The Ashiya City Exhibition also became a rich source of new Gutai members, notably Toshio Yoshida and Shuji Mukai. Co-founded by Yoshihara, the Exhibition was a juried salon show that had been extremely conservative before the war, but that had become a hive of artistic innovation in the Ashiya region since the end of the war.
Another group noted for its contribution to the movement's evolution was Genbi, a multi-disciplinary society also co-founded by Yoshihara with Kan Muramatsu, an art journalist. The group was primarily concerned with ways of bringing traditional Japanese art forms up to date and how to make the country's art scene more internationally relevant - themes that would repeatedly recur in Gutai. Thirteen future Gutai members were Genbi recruits.

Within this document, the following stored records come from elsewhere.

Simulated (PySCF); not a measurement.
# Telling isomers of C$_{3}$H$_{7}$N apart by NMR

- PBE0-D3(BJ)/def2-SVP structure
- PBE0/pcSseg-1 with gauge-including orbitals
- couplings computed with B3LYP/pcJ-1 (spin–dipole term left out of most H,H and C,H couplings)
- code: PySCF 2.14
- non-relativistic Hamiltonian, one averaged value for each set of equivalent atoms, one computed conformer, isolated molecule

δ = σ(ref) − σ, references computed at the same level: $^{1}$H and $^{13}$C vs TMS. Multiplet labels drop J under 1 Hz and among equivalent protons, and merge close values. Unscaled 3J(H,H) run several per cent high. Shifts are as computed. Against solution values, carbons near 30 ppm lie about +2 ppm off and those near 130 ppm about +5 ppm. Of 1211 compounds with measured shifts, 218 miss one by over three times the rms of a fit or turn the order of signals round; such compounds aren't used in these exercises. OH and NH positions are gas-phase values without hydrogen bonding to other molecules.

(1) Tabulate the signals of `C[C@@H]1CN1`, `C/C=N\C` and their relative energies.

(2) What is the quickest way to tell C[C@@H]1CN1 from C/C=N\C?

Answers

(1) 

Gutai artists were strongly influenced by European and American artists of the day, particularly Jackson Pollock and the European Art Informel movement. Many early Gutai directly responded to Pollock's rejection of representation and the unadulterated energy of his drip paintings, including Kazuo Shiraga who made energetic foot paintings and Shozo Shimamoto, known for his explosions of paint onto canvas using a handmade cannon. Jirõ Yoshihara praised Pollock in his Gutai Manifesto of 1956, describing how his work "reveals the scream of matter itself, cries of the paint and enamel."
Gutai's founder also used his 1956 manifesto to herald his enthusiasm for the Art Informel movement: "Their art is free from conventional formalism, demanding something fresh and newborn." While Pollock never responded to Yoshihara's attempt to make contact with him shortly before his death in 1956, Michel Tapie - the French critic who coined the term Art Informel to describe European postwar painting that violently renounced traditional ideas of composition and order - received his attentions with much more interest, and their relationship became longstanding.
The First Gutai Art Exhibition
Sixteen artists took part in the group's first exhibition in Ohara Hall, Tokyo in October 1955. The show, which was unfavorably received in the Tokyo art world, included a number of artworks which have since become some of their best known works, including Kazuo Shiraga's Challenge To The Mud, Saburõ Murakami's Work (Six Holes), and Atsuko Tanaka's interactive sound piece Work (Bell). Their actions that used the body as a medium were especially groundbreaking, predating the comparable American Happenings and European Actionist movements by several years.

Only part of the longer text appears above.